Perched at the helm of this rumbling freight, an auburn-haired woman counts her passengers and scratches a number onto a clipboard. Her uniform consists of a blue baseball cap with W.A.V.E. emblazoned across its front, a pair of oval sunglasses and a short-sleeved, button-down, white shirt with a pack of Doral menthols tucked secretively into the front pocket. Although she is a small woman, her presence extends beyond the nylon seatbelt that crosses her generous lap. Unbothered by the cacophony bubbling behind her, she scans the parking lot to ensure that all are aboard, closes the shuttle's double doors, cranks the oversized steering wheel to the right and sighs into yet another run. She is the driver, and this is her bus.

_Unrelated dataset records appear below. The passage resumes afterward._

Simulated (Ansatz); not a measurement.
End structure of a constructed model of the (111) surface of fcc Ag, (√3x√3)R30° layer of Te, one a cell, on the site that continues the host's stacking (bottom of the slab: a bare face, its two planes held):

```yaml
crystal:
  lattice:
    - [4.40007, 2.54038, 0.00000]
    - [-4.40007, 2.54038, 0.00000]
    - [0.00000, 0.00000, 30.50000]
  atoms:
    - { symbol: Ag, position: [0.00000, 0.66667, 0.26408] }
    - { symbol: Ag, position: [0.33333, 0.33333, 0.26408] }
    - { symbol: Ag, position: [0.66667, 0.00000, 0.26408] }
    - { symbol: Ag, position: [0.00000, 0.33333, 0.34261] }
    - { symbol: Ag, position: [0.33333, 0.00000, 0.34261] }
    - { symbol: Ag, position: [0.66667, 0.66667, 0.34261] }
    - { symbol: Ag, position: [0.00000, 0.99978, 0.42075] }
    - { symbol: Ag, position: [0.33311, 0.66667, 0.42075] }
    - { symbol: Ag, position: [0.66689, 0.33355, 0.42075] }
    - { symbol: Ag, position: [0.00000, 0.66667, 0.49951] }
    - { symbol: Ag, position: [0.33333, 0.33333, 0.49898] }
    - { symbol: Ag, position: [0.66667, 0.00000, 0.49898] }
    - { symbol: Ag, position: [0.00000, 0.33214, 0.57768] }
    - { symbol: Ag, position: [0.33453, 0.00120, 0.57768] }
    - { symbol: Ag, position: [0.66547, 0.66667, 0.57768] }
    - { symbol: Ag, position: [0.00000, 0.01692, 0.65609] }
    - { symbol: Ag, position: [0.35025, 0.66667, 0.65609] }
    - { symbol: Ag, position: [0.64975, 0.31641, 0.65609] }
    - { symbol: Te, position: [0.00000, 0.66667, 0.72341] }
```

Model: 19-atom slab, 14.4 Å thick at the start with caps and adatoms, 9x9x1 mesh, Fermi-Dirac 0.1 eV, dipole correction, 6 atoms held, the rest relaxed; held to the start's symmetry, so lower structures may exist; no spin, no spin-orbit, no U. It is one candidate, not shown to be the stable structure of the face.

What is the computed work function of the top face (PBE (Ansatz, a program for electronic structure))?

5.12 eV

Her name is Sherry Moreno. Her job is neither glamorous nor exciting. She wakes at 5 each morning, and she falls into bed 17 hours later.

She makes the same scheduled stops, traces the same monotonous loop and answers the same repeated questions (“Where is this shuttle going”? “Can you make this next stop?” “Are you going to park-and-ride?”) each day. Some people might consider her job boring, routine. But spend an afternoon talking to Sherry Moreno and you will discover that the cramped shuttle, the duplicated scenery and the clockwork pick ups and drop-offs fade quickly into the background. Spend an afternoon listening to Sherry Moreno and you will find yourself wishing that you had more time to hear everything she had to say.

“It would take you two years to write down all the stories I could tell you,” she says.

And she's right. Sherry Moreno has many stories to tell. She is a person from whom we all could learn something.

Sherry Moreno is a country girl.

“I'm originally from Tabor City, they call it the "Yam City." It's got three stop signs and three red lights. We're country people,” she says in a Southern accent as thick as hand-churned butter. “We (Sherry and her two sisters) grew up on a farm and didn't have no brothers. We had to tote hog feed and crop tobacco like three little old boys, and we've been tough women all our lives.”

You can see the country in the calluses on her hands. She has an edge to her - unrefined but honest. The resilience born and bound in her rural roots has served Sherry well. She is a strong woman; she has had to be.

Sherry never finished high school. She married for the first time at the age of 16; at 19, she gave birth to a son. Her husband, a construction worker who was himself only a year Sherry's senior, traveled constantly, following the pavement and the paychecks. In the beginning, the marriage succeeded.

“We just thought we was so in love,” Sherry says.

It didn't last. Twelve years with husband number one produced two children and a few fond recollections, but the bruises are what Sherry remembers most. Drugs brought out the worst in this man, and Sherry, to protect her children, bore his abuse.

Nine years later, Sherry married a former professional soccer player from Bear Creek, Mexico and moved to Conway, SC. A broken leg had ended her second husband's soccer career, and he looked for solace in a bottle. According to Sherry, he was an entirely different person when he drank.

Eventually, fearing for the safety of herself and her children, she called the police. They arrested her husband, and then they told Sherry to go back to her house, gather her children and everything else she could carry and head out of town before he was released from jail.

So it was that in 1989 Sherry arrived in Wilmington, NC with $20, a suitcase, two kids and no idea of what to do next.

“At the time,” Sherry says, “I didn't know there was such a thing as women's shelters.”